Big Brother, however, is simply one of a plethora of such programmes and it is fair to say that I ignore them all. I shall cut to the chase and outline the reasons for this as follows:


1. The rise of the celebrity. I’ll be perfectly honest here and state categorically that I blame Tony Blair for this. Throughout the twentieth century, we enjoyed the rise of the “star.” The star was someone (male or female) who had achieved excellence in their field. Typically, in the early part of the century, they would be American and a sportsperson (baseballer, footballer or the like), singer, politician or film star. However, this became a global phenomenon and, by the seventies, shows such as Michael Parkinson’s, were full of the leading talents in a variety of areas. Mohamed Ali, Billy Connolly, Peter Ustinov and Orson Wells were amongst his most memorable guests and were true examples of what made a “star.” In other words, they were people who had achieved excellence and through their talent and dedication, had become famous. Fame was therefore of value. It was an aspirational quality and was very often linked to charisma as well as ability.
However, for all their talents, all we knew of these people was of their excellence, ability and achievements. Sometimes, we would learn of their thoughts and experiences via chat shows. But we would never be taken deep into their world – that was not only off-limits, but not of any interest to anyone... Now, skip forward to 1997 and that momentous general election in which John Major’s grey, seedy government were voted out in favour of everybody’s best mate, Tony. The problem that Blair had toiled with for a number of years, was the image of the Labour party. They were seen as devout socialists, grim, northern politicians with no grasp of the realities of modern life. He himself, suddenly became a guitar-wielding, football supporting “everyday bloke” who began to court the support of indie bands such as Oasis, Sleeper and Blur. A wave began to spread in which young people, perhaps bored by the common notion of politics, took an interest in “New Labour.” And so it was that, on entering the front hall of 10 Downing Street, Blair brought with him such political visionaries as Noel Gallagher, David Beckham and George Michael. All part of “Cool Britannia.”
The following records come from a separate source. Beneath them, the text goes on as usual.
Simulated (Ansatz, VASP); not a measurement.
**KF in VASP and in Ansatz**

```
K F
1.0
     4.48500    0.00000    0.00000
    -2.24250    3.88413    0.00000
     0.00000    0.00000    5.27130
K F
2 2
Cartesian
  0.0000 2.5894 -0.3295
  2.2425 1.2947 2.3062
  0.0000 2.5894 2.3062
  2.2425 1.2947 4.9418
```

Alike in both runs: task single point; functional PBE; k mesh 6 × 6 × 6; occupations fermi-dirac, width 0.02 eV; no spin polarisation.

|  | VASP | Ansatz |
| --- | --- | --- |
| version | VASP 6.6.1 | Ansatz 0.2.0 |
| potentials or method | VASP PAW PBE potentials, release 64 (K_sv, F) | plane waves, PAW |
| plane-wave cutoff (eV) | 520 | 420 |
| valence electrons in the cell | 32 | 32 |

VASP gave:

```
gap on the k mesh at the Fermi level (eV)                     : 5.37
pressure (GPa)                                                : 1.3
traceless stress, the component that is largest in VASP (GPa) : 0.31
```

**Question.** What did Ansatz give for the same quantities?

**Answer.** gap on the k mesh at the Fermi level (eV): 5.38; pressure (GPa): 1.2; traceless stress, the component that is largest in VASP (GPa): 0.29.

Gibberish, I know. To think that the stoic British people could possibly be fooled by such a transparent stunt... oh, but they were. They bough it hook, line and sinker, so much so that they voted him in again. Twice in fact! By the time he scuttled away from Westminster as the foundations of his party began to buckle under the strain of bloated incompetence in 2007, the damage was done. Celebrity was here to stay. We were obsessed with fame. Fame over substance. Heat magazine, OK and Hello were the judges of virtue. If you were six foot, blonde and had a chest the size of a light aircraft, you were in. If you were an inarticulate footballer, with the brain the size of a pea and no charisma, so long as you were attractive, you were in. In fact, you were not only in, but you would be encouraged to promote the Labour Party itself! Suddenly, the “body” of stardom had been removed – the need to have proved oneself in a field had evaporated in favour of a quick rise to celebrity status. This was all part of Blair’s plan of course – to try and encourage more “normal” people to the upper-echelons of society. To try and ensure that amongst the rich and famous, the working class were in full abundance. Nice idea, but we already had a structure in place to achieve this. Of my earlier mentions, both Mohamed Ali and Billy Connolly were from humble origins. In fact, their mettle was fuller because of it. Because their rise had been tumultuous and hard-fought, they were right and ready for fame. Compare that with the five minute fame generated by Big Brother. Or the undignified attempts at clawing back halcyon days by the pitiful contestants in I’m A Celebrity... or worst still, those celebrities who simply appear everywhere in a desperate, feeble bid to prove that they have something to offer the world, oh really they do... Jodie Marsh anyone? Why do we need to know about a celebrity’s political affiliation? It will only ever be driven by ignorance or personal bias and let’s face it, does it make a difference to the lives of Noel Gallagher or David Beckham what party is in power?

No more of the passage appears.